1942 - Energy
Energy
Japanese paratroops land in mid-February on Sumatra's oil refineries outside Palembang and quickly take over wells for use by the Imperial Navy, keeping the Dutch and British from disabling production facilities.
Attorney General Thurman Arnold brings charges of criminal conspiracy in March against Standard Oil Co. of New Jersey, accusing the company of having covertly supplied Germany's I. G. Farben chemical colossus with proprietary information related to synthetic-rubber production. President William S. Farish pleads no contest, pays a $5,000 fine (Jersey Standard and several subsidiaries are also fined $5,000 each), and agrees to stop hiding from the United States certain patents for artificial rubber that Jersey Standard has provided to Farben since 1933. (Standard has also been providing gasoline and tetraethyl lead to fuel U-boats and the Lüftwaffe.) Standard's chairman Walter C. Teagle announces his retirement November 21; Farish dies of a heart attack at Milbrook, N.Y., November 29 at age 61.
Clinton, Iowa-born Standard Oil Co. of New Jersey chemical engineer Donald L. (Lewis) Campbell, 38, and three associates come up with a cheaper, more efficient way to "crack" hydrocarbons into smaller molecules and thereby increase the ability to produce aviation fuel (and synthetic rubber) from a fixed amount of crude oil (see Houdry process, 1936). Owners of the Houdry patent have demanded $50 million for use of their process, Standard Oil engineers have tried without success to duplicate it, but Campbell, Homer Z. Martin, Eger V. Murphree, and Charles W. Tyson find that a powdered catalyst mixed with air or oil vapor behaves just like a fluid, creating a chemical reaction as it moves through the raw petroleum; carbon in the hydrocarbon attaches to the catalyst in a steady and continuous breaking-up process that allows a 6,000 percent increase in U.S. output of aviation fuel; within 60 years fluid catalytic cracking will be used in refineries worldwide that produce nearly 500 million gallons of gasoline per day.
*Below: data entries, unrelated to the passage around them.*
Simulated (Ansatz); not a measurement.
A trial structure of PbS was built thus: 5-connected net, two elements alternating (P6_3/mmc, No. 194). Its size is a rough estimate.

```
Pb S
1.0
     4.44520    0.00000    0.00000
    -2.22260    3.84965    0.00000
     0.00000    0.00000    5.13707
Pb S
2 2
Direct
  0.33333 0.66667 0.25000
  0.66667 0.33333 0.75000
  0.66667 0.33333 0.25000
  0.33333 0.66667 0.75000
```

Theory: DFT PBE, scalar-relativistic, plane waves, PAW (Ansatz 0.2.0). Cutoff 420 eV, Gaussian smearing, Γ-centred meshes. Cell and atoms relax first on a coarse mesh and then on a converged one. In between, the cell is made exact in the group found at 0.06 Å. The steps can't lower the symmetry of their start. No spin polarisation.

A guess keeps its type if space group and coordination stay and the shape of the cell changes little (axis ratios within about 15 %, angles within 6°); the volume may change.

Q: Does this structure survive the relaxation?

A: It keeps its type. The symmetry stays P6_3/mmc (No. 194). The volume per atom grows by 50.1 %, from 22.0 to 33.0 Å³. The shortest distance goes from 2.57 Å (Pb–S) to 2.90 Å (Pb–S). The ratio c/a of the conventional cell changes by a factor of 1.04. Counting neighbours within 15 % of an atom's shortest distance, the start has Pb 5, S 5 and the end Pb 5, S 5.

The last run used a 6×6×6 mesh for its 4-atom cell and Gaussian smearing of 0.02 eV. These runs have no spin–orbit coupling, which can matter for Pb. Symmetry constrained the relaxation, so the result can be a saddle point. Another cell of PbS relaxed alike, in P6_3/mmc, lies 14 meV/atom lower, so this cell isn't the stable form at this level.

Washington orders nationwide U.S. gasoline rationing in September, chiefly to reduce rubber consumption. Rationing has begun in May on the East Coast, where U-boat sinkings have reduced tanker shipments, but more than 200 congressmen have requested and received X stickers entitling them to unlimited supplies of gasoline. All U.S. motorists are assigned A, B, or C stickers as of December 1. Those with A stickers are allowed four gallons per week, this will later be reduced to three gallons, but nearly half of all motorists obtain B or C stickers that entitle them to supplementary rations because their driving is essential to the war effort, or public health, or for similar reasons. Truckers receive T stickers permitting them unlimited amounts of gasoline or diesel fuel, but pleasure driving is banned and a 35-mile-per-hour speed limit established on highways.